MASERU — The Basotho Congress Party (BCP) is set to hold an elective conference in Mafeteng on January 26 and 27, over a year after it nearly experienced a third split.
Party leader Thulo Mahlakeng told the Lesotho News Agency (Lena) that starting from this year the BCP will hold its conferences outside Maseru in an effort to reach out to members in the districts.
The BCP has been holding its conferences in Maseru ever since its return from exile in 1991.
Mahlakeng said the party planned to rotate the conferences around the districts to take the party closer to the people.
This year’s conference comes after some of its stalwarts attempted to oust Mahlakeng from leadership in 2011 saying he had changed its name behind their backs.
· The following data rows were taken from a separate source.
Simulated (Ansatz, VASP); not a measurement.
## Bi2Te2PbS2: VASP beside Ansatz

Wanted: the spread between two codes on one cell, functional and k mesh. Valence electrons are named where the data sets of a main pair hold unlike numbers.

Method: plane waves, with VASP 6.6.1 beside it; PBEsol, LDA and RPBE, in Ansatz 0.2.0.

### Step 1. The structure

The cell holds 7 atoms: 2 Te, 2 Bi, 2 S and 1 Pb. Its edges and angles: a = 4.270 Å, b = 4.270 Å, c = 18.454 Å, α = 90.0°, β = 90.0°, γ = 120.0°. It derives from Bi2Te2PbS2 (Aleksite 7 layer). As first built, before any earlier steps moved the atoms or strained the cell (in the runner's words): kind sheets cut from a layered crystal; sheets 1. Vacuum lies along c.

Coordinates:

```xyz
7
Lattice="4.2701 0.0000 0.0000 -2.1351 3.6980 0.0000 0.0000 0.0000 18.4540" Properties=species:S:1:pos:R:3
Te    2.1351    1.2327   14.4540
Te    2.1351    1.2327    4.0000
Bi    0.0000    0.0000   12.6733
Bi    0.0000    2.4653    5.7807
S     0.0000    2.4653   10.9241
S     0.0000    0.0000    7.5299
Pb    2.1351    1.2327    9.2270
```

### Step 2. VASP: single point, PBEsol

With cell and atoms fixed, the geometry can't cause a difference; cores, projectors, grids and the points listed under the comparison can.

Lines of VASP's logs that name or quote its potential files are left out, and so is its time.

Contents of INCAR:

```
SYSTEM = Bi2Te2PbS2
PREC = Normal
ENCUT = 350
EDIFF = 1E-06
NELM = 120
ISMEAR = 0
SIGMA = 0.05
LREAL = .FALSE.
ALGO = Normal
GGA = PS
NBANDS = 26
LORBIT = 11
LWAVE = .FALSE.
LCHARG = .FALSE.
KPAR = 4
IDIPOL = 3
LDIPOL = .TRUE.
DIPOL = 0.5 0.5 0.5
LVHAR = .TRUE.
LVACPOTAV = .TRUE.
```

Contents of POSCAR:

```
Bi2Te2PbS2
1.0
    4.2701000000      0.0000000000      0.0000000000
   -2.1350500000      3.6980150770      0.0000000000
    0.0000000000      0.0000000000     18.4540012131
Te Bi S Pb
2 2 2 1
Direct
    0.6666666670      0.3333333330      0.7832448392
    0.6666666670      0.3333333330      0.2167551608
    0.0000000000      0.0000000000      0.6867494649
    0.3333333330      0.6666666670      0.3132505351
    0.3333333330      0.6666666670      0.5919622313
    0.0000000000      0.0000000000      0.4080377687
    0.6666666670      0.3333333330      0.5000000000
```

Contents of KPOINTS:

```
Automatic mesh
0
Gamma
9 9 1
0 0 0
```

The stalwarts, Ntsukunyane Mphanya and Matsobane Putsoa, were complaining that Mahlakeng had changed the party’s name from Basutoland Congress Party to Basotho Congress Party which meant that the party was no longer the same.
Mahlakeng heaved a sigh of relief when in January last year the Court of Appeal President Justice Michael Ramodibedi ruled that the Basotho Congress Party and the Basutoland Congress Party are one and the same entity ending a month-old row over the name of the party.
The judgment meant Mahlakeng remained the legitimate and only leader of the BCP which had been torn by bitter factional fights.
Justice Ramodibedi ruled that Mahlakeng was correct in insisting his nemesis, Putsoa and Mphanya, were wrong to suggest the Basotho Congress Party and the Basutoland Congress party were two different entities.
Putsoa and Mphanya, supported by a committee of 17 members, had planned to hold a special conference in January last year to elect a new national executive committee of the Basutoland Congress Party while sidelining Mahlakeng and the Basotho Congress Party executive committee.
They also wanted to register with the Independent Electoral Commission (IEC) as a different entity from the Basotho Congress Party, saying Mahlakeng had formed “a thing of his” that had no connection with their party.
They also wanted Mahlakeng and the Basotho Congress Party to vacate the party headquarters in Maseru alleging the party did not have any offices.
The Putsoa-led faction also wanted to stop Mahlakeng and the Basotho Congress Party from collecting rentals from tenants at the party’s properties arguing the properties belonged to the Basutoland Congress Party.
If Justice Ramodibedi had not ruled that the Basutoland Congress Party and the Basotho Congress Party were one party, Putsoa and Mphanya would have held their elective conference and ousted Mahlakeng from the party offices.
Mahlakeng would also have found himself being struck off the party’s candidate list for the 2012 general election.
Putsoa’s faction had asked for an order which would have restrained the IEC and the Registrar of Societies from dealing with the affairs of the Basotho Congress Party after the High Court had in 2011 ruled that Basotho Congress Party and the Basutoland Congress Party were two different entities.
Following this ruling, the faction led by Putsoa and Mphanya began arrangements to prepare for an annual general meeting to elect their party’s national executive committee.
Mahlakeng appealed against the High Court decision.
The BCP never held any general conference since then.
Mahlakeng confirmed to Lena that Lesotho’s oldest political party was weakened by two splits.
The near fatal split was in 1997 when the founding member and leader Ntsu Mokhehle toppled the government he led by forming the Lesotho Congress for Democracy in parliament, making the party that had won all 65 constituencies to become an opposition.
The second split was in 2002 when Molapo Qhobela, who had been elected leader after Mokhehle’s defection, formed the Basutoland African Congress after months of infighting with Mphanya.
Mahlakeng said it’s high time that the party engaged in educating voters the difference between BCP ideology and other parties’.